How Did Prince and Andy Warhol Wind Up before the Supreme Court?

Jessica Silbey, Boston University School of Law

Abstract

The US Supreme Court will take another crack at defining the fair use doctrine of copyright law—a standard that has so far remained fairly oblique in the law. And to do so, the justices will have to consider the history of a law that stretches back to the earliest renderings of life in the United States.

The case before the court on October 12, Andy Warhol Foundation for the Visual Arts, Inc. v. Goldsmith, hinges on a portrait of the artist Prince by photographer Lynn Goldsmith.

Goldsmith photographed the musician in her studio in 1981, just as his career was taking off. It was a quick session, she said in her testimony for the suit and Prince was uncomfortable and eager to split. She got the portrait—a black-and-white photo that became part of her oeuvre, but was never circulated.

A few years later, Vanity Fair paid Goldsmith to license her piece as an artistic reference photo. The magazine hired famed pop artist Andy Warhol to create a rendering of Prince based on Goldsmith’s photo, which ultimately ran with a story about Prince in a 1984 issue of Vanity Fair.
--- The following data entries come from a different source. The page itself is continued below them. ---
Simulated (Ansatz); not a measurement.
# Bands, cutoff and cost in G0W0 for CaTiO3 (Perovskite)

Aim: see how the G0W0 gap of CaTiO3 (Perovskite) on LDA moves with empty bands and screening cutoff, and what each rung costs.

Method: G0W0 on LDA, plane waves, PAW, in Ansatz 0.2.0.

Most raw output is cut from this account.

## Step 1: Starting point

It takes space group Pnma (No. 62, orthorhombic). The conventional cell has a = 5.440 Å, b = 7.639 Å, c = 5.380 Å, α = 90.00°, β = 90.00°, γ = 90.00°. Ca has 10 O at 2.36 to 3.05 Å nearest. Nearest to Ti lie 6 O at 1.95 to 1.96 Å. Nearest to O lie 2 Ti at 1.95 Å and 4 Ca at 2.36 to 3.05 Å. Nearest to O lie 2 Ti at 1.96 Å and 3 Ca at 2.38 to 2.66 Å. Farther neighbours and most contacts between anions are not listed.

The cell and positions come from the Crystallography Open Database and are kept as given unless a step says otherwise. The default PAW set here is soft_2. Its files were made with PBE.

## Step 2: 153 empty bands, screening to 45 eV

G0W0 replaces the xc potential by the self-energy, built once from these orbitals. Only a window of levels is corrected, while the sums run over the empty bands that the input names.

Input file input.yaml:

All this is fine. The problem came years later: in 2016, after the musician’s death, Condé Nast (Vanity Fair’s parent company), reached out to the Andy Warhol Foundation to use the same 1984 print for a special commemorative issue of the magazine. They discovered that Warhol hadn’t made just one print from Goldsmith’s photo; he’d made more than a dozen. Condé Nast paid the foundation to use another one of Warhol’s Prince prints (this time in orange) for the cover, but neither the magazine nor the Warhol Foundation paid Goldsmith again.

The question for the justices is whether that second use of a print infringes on her copyright in the photograph on which it was based.

“It’s an interesting case,” says Jessica Silbey, a Boston University School of Law professor, who studies intellectual property law. “One question that will come up is whether Vanity Fair had to pay Goldsmith an artist fee at all. Under the ‘fair use’ doctrine, you don’t need permission, that’s the whole point.” Silbey, also the Yanakakis Faculty Research Scholar at BU, dives deep into the nuances of this case with BU Today.